CRM stands for "Customer Relationship Management" but we actually use it to manage contacts and donations. It is how we send our massive newsletter once in a while.
Tutorial
Basic access
The main website is at:
It is protected by basic authentication and the site's login as well, so you actually need two sets of password to get in.
To set up basic authentication for a new user, the following command must be executed on the CiviCRM server:
htdigest /etc/apache2/htdigest 'Tor CRM' <username>
Once basic authentication is in place, the Drupal/CiviCRM login page can be accessed at: https://crm.torproject.org/user/login
Howto
Monitoring mailings
The CiviCRM server can generate large mailings, in the order of hundreds of thousands of unique email addresses. Those can create significant load on the server if mishandled, and worse, trigger blocking at various providers if not correctly rate-limited.
For this, we have various knobs and tools:
- Grafana dashboard watching the two main mail servers
-
Place to enable/disable mailing (grep for
Send sched
...) - Where the batches are defined
- The Civimail interface should show the latest mailings (when clicking twice on "STARTED", from there click the Report button to see how many mails have been sent, bounced, etc
The Grafana dashboard is based on metrics from Prometheus, which can be inspected live with the following command:
curl -s localhost:3903/metrics | grep -v -e ^go_ -e '^#' -e '^mtail' -e ^process -e _tls_; postfix-queues-sizes
Using lnav
can also be useful to monitor logs in real time, as it
provides per-queue ID navigation, marks warnings (deferred messages)

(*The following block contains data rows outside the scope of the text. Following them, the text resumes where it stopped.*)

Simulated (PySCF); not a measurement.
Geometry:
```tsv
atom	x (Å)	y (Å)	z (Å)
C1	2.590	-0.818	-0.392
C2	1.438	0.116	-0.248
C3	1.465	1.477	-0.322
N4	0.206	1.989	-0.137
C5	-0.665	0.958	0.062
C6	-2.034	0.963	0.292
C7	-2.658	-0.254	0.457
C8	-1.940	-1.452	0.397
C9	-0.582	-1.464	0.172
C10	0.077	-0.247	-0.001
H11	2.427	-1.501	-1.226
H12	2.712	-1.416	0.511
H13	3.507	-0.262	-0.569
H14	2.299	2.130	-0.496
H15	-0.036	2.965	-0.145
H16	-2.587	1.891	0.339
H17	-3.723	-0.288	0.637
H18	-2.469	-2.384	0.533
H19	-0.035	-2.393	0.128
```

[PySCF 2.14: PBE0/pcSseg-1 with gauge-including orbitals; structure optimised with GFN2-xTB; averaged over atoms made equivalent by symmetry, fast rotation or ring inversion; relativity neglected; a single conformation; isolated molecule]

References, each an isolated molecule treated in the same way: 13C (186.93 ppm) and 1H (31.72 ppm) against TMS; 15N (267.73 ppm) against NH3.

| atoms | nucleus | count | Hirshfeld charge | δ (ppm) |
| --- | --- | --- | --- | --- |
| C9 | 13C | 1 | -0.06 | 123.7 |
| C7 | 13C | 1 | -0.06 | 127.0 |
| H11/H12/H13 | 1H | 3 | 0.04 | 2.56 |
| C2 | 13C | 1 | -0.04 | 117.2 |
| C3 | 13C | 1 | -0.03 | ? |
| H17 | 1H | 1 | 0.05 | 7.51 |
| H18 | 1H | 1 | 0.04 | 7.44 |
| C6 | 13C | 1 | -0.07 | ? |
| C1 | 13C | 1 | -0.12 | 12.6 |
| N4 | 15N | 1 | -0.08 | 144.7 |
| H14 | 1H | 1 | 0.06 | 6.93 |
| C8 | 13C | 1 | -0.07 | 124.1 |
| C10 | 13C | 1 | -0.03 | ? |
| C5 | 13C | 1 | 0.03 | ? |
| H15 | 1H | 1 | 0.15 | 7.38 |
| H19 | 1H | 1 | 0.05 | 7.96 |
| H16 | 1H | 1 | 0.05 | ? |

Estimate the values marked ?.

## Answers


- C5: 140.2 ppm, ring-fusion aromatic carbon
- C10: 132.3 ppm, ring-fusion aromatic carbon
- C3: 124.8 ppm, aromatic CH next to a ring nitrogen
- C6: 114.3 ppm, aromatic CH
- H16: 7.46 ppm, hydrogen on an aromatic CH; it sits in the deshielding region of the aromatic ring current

in yellow and errors (bounces) in red.
A few commands to inspect the email queue:
-
List the queue, with more recent entries first
postqueue -j | jq -C .recipients[] | tac
-
Find how many emails in the queue, per domain:
postqueue -j | jq -r .recipients[].address | sed 's/.*@//' | sort | uniq -c | sort -n
Note that the
qshape deferred
command gives a similar (and actually better) output.
In case of a major problem, you can stop the mailing in CiviCRM and put all emails on hold with:
postsuper -h ALL
Then the postfix-trickle
script can be used to slowly release
emails:
postfix-trickle 10 5
When an email bounces, it should go to civicrm@crm.torproject.org
,
which is an IMAP mailbox periodically checked by CiviCRM. It will
ingest bounces landing in that mailbox and disable them for the next
mailings. It's also how users can unsubscribe from those mailings, so
it is critical that this service runs correctly.
A lot of those notes come from the issue where we enabled CiviCRM to receive its bounces.
Handling abuse complains
Our postmaster alias can receive emails like this:
Subject: Abuse Message [AbuseID:809C16:27]: AbuseFBL: UOL Abuse Report
Those emails usually contain enough information to figure out which email address filed a complaint. The action to take is to remove them from the mailing. Here's an example email sample:
Received: by crm-int-01.torproject.org (Postfix, from userid 33)
id 579C510392E; Thu, 4 Feb 2021 17:30:12 +0000 (UTC)
[...]
Message-Id: <20210204173012.579C510392E@crm-int-01.torproject.org>
[...]
List-Unsubscribe: <mailto:civicrm+u.2936.7009506.26d7b951968ebe4b@crm.torproject.org>
job_id: 2936
Precedence: bulk
[...]
X-CiviMail-Bounce: civicrm+b.2936.7009506.26d7b951968ebe4b@crm.torproject.org
[...]
Your bounce might have only some of those. Possible courses of action to find the victim's email:
- Grep for the queue ID (
579C510392E
) in the mail logs - Grep for the Message-Id
(
20210204173012.579C510392E@crm-int-01.torproject.org
) in mail logs (withpostfix-trace
)
Once you have the email address:
- Head for the CiviCRM search interface to find that user
- Remove the from the "Tor News" group, in the
Group
tab
Another option is to go in Donor record > Edit communication preferences > check do not email.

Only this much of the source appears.